High-intensity Black ‘N’ Roll With Pure Thrash Energy & Violence

High-intensity Black ‘N’ Roll With Pure Thrash Energy & Violence

Band: Exitus

Album: Hell’s Manifest (EP)

Released date: January 25th, 2018

Genre: Black/Death/Thrash Metal

Country: Philippines

LabelThis Metal Lust Productions

 

After three demos, one extended play, and a couple of split releases with Armaros, Bloodreich, and Explicit; Exitus have brought us yet another filthy offering for the fourth consecutive year (2015-2018) since the band’s existence in 2001. “Hell’s Manifest” is the latest odium that this trio of Filipino extreme metal maniacs had crafted to spread their brand of high-intensity and savage metal music. Released last January 25th of 2018 with a limited 66 cassette copies, this new EP holds five off-color, including a cover of Hellhammer‘s ‘Messiah‘, black/speed metal tracks with a rugged touch of straight-up rock ‘n’ roll.

In my own opinion, Exitus is one of the few modern metal bands out there who, in actuality, can incorporate a lightened up beer rock ‘n’ roll element to their evil sounding music and not get lame or boring. And they had once again proven that with the release of “Hell’s Manifest“. See, every tune in this latest offering is catchy, purely fucking nasty, and entertaining at the same time. Jay Orosa‘s vocal delivery is one of the things that will send shivers down the audience’s spines in this record as he spits venom with his high-pitched traditional black metal shrieks.

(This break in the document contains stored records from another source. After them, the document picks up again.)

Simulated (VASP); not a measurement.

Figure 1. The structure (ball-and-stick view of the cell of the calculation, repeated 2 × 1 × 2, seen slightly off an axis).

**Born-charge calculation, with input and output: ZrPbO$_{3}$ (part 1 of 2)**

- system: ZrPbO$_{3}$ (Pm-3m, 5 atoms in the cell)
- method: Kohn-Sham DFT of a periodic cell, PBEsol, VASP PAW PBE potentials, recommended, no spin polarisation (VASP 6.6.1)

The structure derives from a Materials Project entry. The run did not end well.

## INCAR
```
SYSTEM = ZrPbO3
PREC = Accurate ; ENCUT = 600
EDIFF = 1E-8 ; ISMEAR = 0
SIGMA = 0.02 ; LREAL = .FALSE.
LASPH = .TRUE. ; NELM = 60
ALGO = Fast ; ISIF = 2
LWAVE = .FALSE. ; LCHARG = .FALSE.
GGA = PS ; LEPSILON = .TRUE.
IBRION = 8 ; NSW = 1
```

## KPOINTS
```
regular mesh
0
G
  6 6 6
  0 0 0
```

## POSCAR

The ax department, also handled by the band’s frontman, is loaded with some headbanging thrash and black metal guitar work merged with that haunting old school heavy metal and Motorhead-esque rock ‘n’ roll riffs. Now, even if the riffs here are rather no sweat and straightforward, Jay‘s execution of using those basic driving rhythms of the simple riffing make the songs in the album heavy and it is not monotonous as it keeps the listener’s entertained throughout the EP’s running time. Yes, the guitar sound might be dirty and distorted, but that rock ‘n’ roll essence that the band wants to conjure is still very coherent.

The tempos of the tunes are mid-paced and in some moments a bit slower, which makes it fully convenient for headbanging. This timing and speed are perfect to give the listeners a chance to hear that cranked up and loud bass section, which is rendered by Jay himself since Jerome Alcantara is on indefinite leave during the recording of “Hell’s Manifest“. Though Jerome did make some contributions to the lyrics of the tracks in this EP even with his absence during the recording. Jay‘s bass playing stays chugging with every song along with the perfectly syncopated drum hammering of Joal Eduarte. Joel does bring the speed metal style to the table with his performance behind the kit, but that more classic rock ‘n’ roll nature always stands out because of the more groovy, mid-paced, and simplistic style that he carries out throughout the EP.

Production wise, Exitus had once again brought that empowering the whole ‘old school metal essence’ concept as the offering is still in that classic extremely-muzzy-that-it-makes-it-all-sound-good sound mixing like its predecessors which makes this opus an ideal record for fans of raw and despicably buzzing extreme metal music. And though it is done in this muddy style, the instruments and vocal lines (in spite of the fact that it is embroidered on each other) are still distinct from each other.

So, what do we have here? Well, we have simply five tracks (four, if we don’t count the Hellhammer cover) of pure black/thrash metal aggression, fused with some intelligible speed metal traits and rock ‘n’ roll melody. If you fellas like your extreme metal music memorable, straightforward and relatively fast; then I suggest that you go and get this EP.  Man, this right here is fucking rock ‘n’ roll in its ugliest form. I bet some of you had even already figured that out by just looking at the killer artwork of this EP which also, by the way, tells us a lot of Exitus‘s strong anti-Christianity lyrical themes.